I am trying to perform gradient descent to compute three MLEs (from scratch). I have data $x_i=s_i+w_i$ where $s_i=A(nu_i/nu_0)^{alpha}(nu_i/nu_0+1)^{-4alpha}$ where I have calculated the first derivatives analytically:
import numpy as np
import matplotlib.pyplot as plt
#model function s_i
def signal(A,nu_0,alpha,nu):
return A*(nu/nu_0)**alpha*(1+nu/nu_0)**(-4*alpha)
#partial derivatives of log likelihood function
def MLE_A(A,nu_0,alpha,nu,x_i):
nu=np.array(nu)
x_i=np.array(x_i)
return -np.sum(((nu/nu_0)**alpha*((A*(nu/nu_0)**alpha)/(nu/nu_0+1)**(4*alpha)-x_i))/(nu/nu_0+1)**(4*alpha))
def MLE_alpha(A,nu_0,alpha,nu,x_i):
nu=np.array(nu)
x_i=np.array(x_i)
return -np.sum((A*(nu/nu_0)**alpha*(4*np.log(nu/nu_0+1)-np.log(nu/nu_0))*(x_i*(nu/nu_0+1)**(4*alpha)-A*(nu/nu_0)**alpha))/(nu/nu_0+1)**(8*alpha))
def MLE_nu_0(A,nu_0,alpha,nu,x_i):
nu=np.array(nu)
x_i=np.array(x_i)
return -np.sum((A*alpha*(nu/nu_0)**(alpha)*(nu_0-3*nu)*((x_i*((nu)/nu_0+1)**(4*alpha))-A*(nu/nu_0)**alpha))/(nu_0*(nu+nu_0)*((nu)/nu_0+1)**(8*alpha)))
def gradient_descent(A_init,nu_0_init,alpha_init,nu,x_i,iterations=1000,learning_rate=0.01):
A=A_init
nu_0=nu_0_init
alpha=alpha_init
theta=np.array([A_init,nu_0_init,alpha_init])
updated_theta=[theta]
for i in range(iterations):
new_theta = theta - learning_rate * np.array([MLE_A(A,nu_0,alpha,nu,x_i), MLE_nu_0(A,nu_0,alpha,nu,x_i), MLE_alpha(A,nu_0,alpha,nu,x_i)])
theta=new_theta
updated_theta.append(theta)
A,nu_0,alpha = new_theta[0],new_theta[1],new_theta[2]
return(updated_theta)
A=6
nu_0=2
alpha=1
nu=np.linspace(0.05,1.0,200)
x_i=signal(A,nu_0,alpha,nu)+np.random.normal(0,0.05,len(nu))

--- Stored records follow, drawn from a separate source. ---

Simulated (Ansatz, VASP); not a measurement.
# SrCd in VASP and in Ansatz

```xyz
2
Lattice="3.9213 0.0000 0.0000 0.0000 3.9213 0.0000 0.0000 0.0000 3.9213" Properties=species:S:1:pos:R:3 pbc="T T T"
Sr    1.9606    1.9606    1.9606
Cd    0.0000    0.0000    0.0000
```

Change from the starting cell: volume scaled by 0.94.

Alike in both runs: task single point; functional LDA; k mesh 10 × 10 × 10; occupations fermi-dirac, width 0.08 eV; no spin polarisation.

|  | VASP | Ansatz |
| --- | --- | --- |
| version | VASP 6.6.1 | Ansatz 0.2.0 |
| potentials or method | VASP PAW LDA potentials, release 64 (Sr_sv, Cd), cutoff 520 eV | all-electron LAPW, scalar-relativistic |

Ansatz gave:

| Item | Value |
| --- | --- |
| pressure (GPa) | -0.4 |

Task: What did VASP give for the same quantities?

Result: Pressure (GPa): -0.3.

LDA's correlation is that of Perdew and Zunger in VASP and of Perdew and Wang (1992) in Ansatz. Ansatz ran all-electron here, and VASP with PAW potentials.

params= gradient_descent(A,nu_0,alpha,nu,x_i,iterations=10000,learning_rate=0.01)
print(params[-1])
A_fit=params[-1][0]
nu_0_fit=params[-1][1]
alpha_fit=params[-1][2]
plt.plot(nu,x_i)
plt.plot(nu,signal(A_fit,nu_0_fit,alpha_fit,nu))
plt.show()
Sometimes I get errors like RuntimeWarning: overflow encountered in power and RuntimeWarning: invalid value encountered in true_divide and sometimes I get wildly off values. I used different values for the learning rate and it did not fix it. I have checked the functions by hand and using symbolic software. Also, I used latexify to see that I did type them in right so I am assuming it is my implementation of the gradient descent that is somehow off.
Your MCVE seems to have hard time with some xi
values when assessing derivatives: it experiences overflow or division by 0. As a consequence, your parameter vector contains NaN
and the algorithm fails.
For some setup, the problem is not present, for instance fixing the random seed to:
np.random.seed(1234567)
Generate a dataset that prevents your code to fail and then we get the following result:
# [5.66701368 2.18827948 5.48118174]
Which may indicate that the last derivative is not exact.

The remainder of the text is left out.